How the Commentariat Underestimated Boris Johnson


What a difference a few months can make in politics. When Boris Johnson became Tory leader back in July, bookies were taking bets on him being the shortest-lived PM in history. Even 2020 seemed a long way off.

Having secured the biggest Tory majority since Margaret Thatcher, it’s now plausible he could become the longest serving.

Betfair’s exchange market prices his departure at a meagre 1.51 to be 2024 or later. In other words, the least that market expects is for him to fight the next election and, starting 162 seats ahead of Labour, the Tories will likely be heavily odds-on to win again.

No doubt – the commentariat massively underestimated Boris Johnson. Me too, until he became Tory leader. I initially assumed that fellow MPs distrusted him and despaired at his lack of attention to detail.

Tories pick heavyweights, right? Then I saw one former critic after another, whether in parliament or the Tory press, fall into line and overlook the rather sinister allegations surrounding that leadership campaign.

Fortunately, I wised up before the election. It almost immediately became evident that he could monopolise the vast stack of Brexit Party defectors. It was clear from polls and vox pops that he could cut through with voters like no other British politician.

‘Boris is Trump Mark II’

The short, simple slogans, the size of his personality, the noise and distractions generated by his social media outriders – all are guaranteed to suck up all the media oxygen. In that sense at least, he is Donald Trump Mark II.

Johnson’s victory is yet another blow to what I call the ‘engaged minority’. People who follow politics in some detail and therefore assume elections will revolve around the narratives pushed by well-informed professional journalists and relatively highbrow media.
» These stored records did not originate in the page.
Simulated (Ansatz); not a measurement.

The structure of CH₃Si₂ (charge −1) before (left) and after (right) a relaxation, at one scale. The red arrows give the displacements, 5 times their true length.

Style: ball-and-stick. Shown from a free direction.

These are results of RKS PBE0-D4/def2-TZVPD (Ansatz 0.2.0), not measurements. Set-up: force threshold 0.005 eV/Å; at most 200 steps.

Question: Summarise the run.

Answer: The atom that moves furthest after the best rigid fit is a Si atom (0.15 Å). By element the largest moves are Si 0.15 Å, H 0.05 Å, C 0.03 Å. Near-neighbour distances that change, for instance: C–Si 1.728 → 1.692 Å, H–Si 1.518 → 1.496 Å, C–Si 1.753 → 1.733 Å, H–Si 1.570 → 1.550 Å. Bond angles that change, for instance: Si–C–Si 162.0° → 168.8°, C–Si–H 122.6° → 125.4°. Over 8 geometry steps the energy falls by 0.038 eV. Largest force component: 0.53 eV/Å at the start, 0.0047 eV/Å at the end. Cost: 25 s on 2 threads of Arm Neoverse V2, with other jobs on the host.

The engaged minority spent the last three and a half years poring over every little parliamentary move and tactic, or policy implication of Brexit (this is not a criticism, it is our job), or creating unfathomably weird programmes such as Brexitcast.

In contrast, the pro-Brexit movement cranked up its online slogan machine – ‘Surrender Act’, ‘Remoaners’, ‘Enemies of the People’, ‘Get Brexit Done’. Memes and short clips of their opponents shorn of context, do cut through.

Many more people repeated these simple slogans word for word, than made the simple charge that Boris Johnson was largely responsible for the Brexit delay due to his leading the revolt against Theresa May.

Equally, Boris confirmed what we knew from Trump – that scandals don’t stick anymore. How many politicians who resigned over the years must be watching nowadays, head in hands, realising all they needed to do was ride the storm out?